The Federal Reserve is building artificial intelligence into its daily work to achieve operational efficiencies in payments, financial management, human resources and the financial services it provides to the U.S. Treasury, Fed Governor Christopher J. Waller said Tuesday (Feb. 24).
In a speech delivered at the Federal Reserve Bank of Boston 2026 Technology-Enabled Disruption Conference in Boston, Waller said the Fed built an “innovation practice” that encompasses the entire Federal Reserve System so that technologies can be tested and implemented more efficiently than if that work were to be done at each of its banks.
In the case of AI, the Fed developed a general-purpose AI platform to be used by all Reserve bank employees.
“Our approach is intentionally business-led and AI-enabled,” Waller said. “We start with the problem to be solved and the business need, then apply the right capability from across the AI stack. That discipline helps us deliver real business value while avoiding unnecessary complexity and cost.”
With the general-purpose AI for all employees, the Fed aims to provide a digital assistant that can do things such as drafting, summarizing and analyzing information so employees can focus on higher value activities. In practice, Fed staff use this tool for tasks such as generating key themes from background materials ahead of a meeting and summarizing and prioritizing emails and documents that arrived while they were on vacation.
“In both cases, the tool handles the volume and the first pass,” Waller said. “The human makes the decisions.”
Another key focus of the Fed’s deployment of AI is in software development. Coding assistants accelerate many of the tasks involved in software development, enabling developers to focus on the security and quality that are critical for an institution like the Federal Reserve.
“At the Fed, we’re already seeing strong early uptake — with hundreds of developers adopting these tools quickly — which tells us this capability is meeting a real need,” Waller said.
The third focus of the Fed’s initiative is embedding AI into existing platforms rather than asking teams to adopt entirely new tools. This enables the Fed to make improvements without creating fragmented solutions.
“Given how quickly the technology is evolving, consuming AI through vendor platforms allows us to benefit from ongoing improvements, rather than building and maintaining tools that can become costly and stable,” Waller said.

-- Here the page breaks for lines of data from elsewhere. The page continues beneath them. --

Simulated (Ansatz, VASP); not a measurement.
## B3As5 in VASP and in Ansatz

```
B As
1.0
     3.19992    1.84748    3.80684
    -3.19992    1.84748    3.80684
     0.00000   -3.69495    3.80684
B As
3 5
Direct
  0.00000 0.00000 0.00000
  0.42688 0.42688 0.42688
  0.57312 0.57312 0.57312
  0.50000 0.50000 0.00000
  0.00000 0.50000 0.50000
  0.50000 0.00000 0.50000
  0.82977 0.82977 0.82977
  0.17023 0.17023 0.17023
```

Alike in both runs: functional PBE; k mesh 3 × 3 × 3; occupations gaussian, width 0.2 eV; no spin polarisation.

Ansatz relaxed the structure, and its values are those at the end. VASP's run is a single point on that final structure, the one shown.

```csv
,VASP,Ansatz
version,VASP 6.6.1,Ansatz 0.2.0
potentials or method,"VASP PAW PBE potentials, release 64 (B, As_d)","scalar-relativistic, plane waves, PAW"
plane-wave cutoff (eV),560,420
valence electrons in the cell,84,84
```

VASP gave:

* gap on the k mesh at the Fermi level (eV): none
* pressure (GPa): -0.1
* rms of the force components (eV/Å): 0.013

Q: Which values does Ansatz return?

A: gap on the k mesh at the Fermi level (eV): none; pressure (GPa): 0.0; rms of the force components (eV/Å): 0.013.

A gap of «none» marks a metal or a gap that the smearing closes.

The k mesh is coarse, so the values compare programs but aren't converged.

Waller delivered his remarks on the same day Federal Reserve Governor Lisa Cook said in a speech that rapid advances in AI could pose new challenges for the central bank’s traditional tools as it fundamentally reshapes the U.S. economy.
The PYMNTS Intelligence report “Agentic AI Breaks Out of the Sandbox” found that among chief product officers at U.S. enterprise level firms, as of November, 11.7% are already using agentic AI and another 11.7% are piloting/testing the technology.
Three months earlier, in August, those figures stood at 1.7%.